Joseph Spak at UBS is especially skeptical. He increased his price target to $226 per share in November, but kept his sell rating. He thinks the market is giving Tesla too much credit for its artificial intelligence (AI) ambitions. His outlook implies 49% downside.

Shares of Palantir Technologies (NASDAQ: PLTR) have more than quadrupled this year due to a series of strong financial results. But most Wall Street analysts now view the stock as overpriced. The median 12-month target of $39 per share implies 47% downside from the current share price of $74.

Brent Thill at Jefferies is particularly bearish. He reiterated his price target of $28 per share in November and kept a sell rating on the stock. Thill sees valuation as a serious problem for Palantir. His outlook implies 62% downside.

Here's what investors should know about Tesla and Palantir.

Tesla: The stock UBS believes could fall 49%

Tesla reported encouraging third-quarter financial results. Revenue increased 8% to $25.1 billion on strong sales growth in the energy generation and storage segment, as well as the services segment (supercharging, insurance). Gross margin expanded 195 basis points due in part to an increase in full self-driving (FSD) sales, and non-GAAP (adjusted) earnings climbed 9% to $0.72 per diluted share.

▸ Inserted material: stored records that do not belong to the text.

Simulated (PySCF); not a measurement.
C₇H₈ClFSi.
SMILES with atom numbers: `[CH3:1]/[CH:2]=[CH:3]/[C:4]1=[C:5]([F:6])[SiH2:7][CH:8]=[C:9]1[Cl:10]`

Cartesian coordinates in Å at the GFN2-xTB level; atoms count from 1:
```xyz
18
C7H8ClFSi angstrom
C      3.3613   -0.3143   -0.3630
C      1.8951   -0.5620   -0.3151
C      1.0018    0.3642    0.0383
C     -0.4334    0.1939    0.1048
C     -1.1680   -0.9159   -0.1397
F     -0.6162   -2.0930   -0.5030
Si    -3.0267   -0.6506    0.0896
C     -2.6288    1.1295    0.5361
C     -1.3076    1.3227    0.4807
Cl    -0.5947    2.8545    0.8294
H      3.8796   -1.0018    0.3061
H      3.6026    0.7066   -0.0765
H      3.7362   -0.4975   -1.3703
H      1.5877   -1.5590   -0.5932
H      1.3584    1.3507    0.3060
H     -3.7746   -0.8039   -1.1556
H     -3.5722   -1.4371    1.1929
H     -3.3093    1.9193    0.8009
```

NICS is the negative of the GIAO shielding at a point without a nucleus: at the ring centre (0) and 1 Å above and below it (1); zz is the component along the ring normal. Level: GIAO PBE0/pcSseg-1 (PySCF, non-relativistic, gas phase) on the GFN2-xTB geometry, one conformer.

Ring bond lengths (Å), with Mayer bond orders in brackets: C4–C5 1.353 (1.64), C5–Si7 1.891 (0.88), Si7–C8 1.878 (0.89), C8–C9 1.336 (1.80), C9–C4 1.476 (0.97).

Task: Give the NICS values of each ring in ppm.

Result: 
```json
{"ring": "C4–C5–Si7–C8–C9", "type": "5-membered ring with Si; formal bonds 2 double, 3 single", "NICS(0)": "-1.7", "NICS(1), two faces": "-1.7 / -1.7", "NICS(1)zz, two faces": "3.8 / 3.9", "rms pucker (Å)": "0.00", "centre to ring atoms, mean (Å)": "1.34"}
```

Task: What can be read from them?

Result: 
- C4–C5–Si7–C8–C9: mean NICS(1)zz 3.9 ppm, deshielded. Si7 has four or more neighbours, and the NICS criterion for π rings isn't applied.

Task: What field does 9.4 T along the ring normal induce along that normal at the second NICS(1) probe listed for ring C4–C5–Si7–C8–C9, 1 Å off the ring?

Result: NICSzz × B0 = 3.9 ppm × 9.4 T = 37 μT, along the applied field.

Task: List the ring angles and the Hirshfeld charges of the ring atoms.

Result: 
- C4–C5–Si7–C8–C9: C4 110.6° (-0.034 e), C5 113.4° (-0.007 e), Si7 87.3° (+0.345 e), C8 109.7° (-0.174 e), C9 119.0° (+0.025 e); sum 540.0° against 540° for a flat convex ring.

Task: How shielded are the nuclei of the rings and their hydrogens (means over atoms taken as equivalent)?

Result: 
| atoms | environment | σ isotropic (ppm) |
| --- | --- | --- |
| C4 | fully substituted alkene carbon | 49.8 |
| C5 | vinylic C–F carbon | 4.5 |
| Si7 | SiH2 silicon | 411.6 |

Admittedly, revenue and earnings growth were far from spectacular, but gross profit margin hit 19.8% in the quarter, the highest level since 2022. That was encouraging because Tesla has been caught in a cycle where rising interest rates weakened demand, creating a need for price cuts that hurt profits. In fact, earnings had fallen in the previous four quarters. But interest rates are dropping and margins are expanding, which hints at better days ahead.

Additionally, CEO Elon Musk on the earnings call reiterated certain comments he made at the Cybercab event in October. Tesla plans to release an unsupervised version of its FSD software and open a ride-hailing service to the public in California and Texas next year. That would increase its addressable market. Spending on autonomous ride-hailing could hit $5 trillion by 2030, according to Statista.

However, Wall Street expects Tesla's adjusted earnings to increase 29% in the next year. That estimate makes the current valuation of 180 times adjusted earnings look expensive, but earnings growth may accelerate in the future as Tesla earns more revenue from FSD and scales its robotaxi business. In other words, the current valuation may be less expensive in hindsight.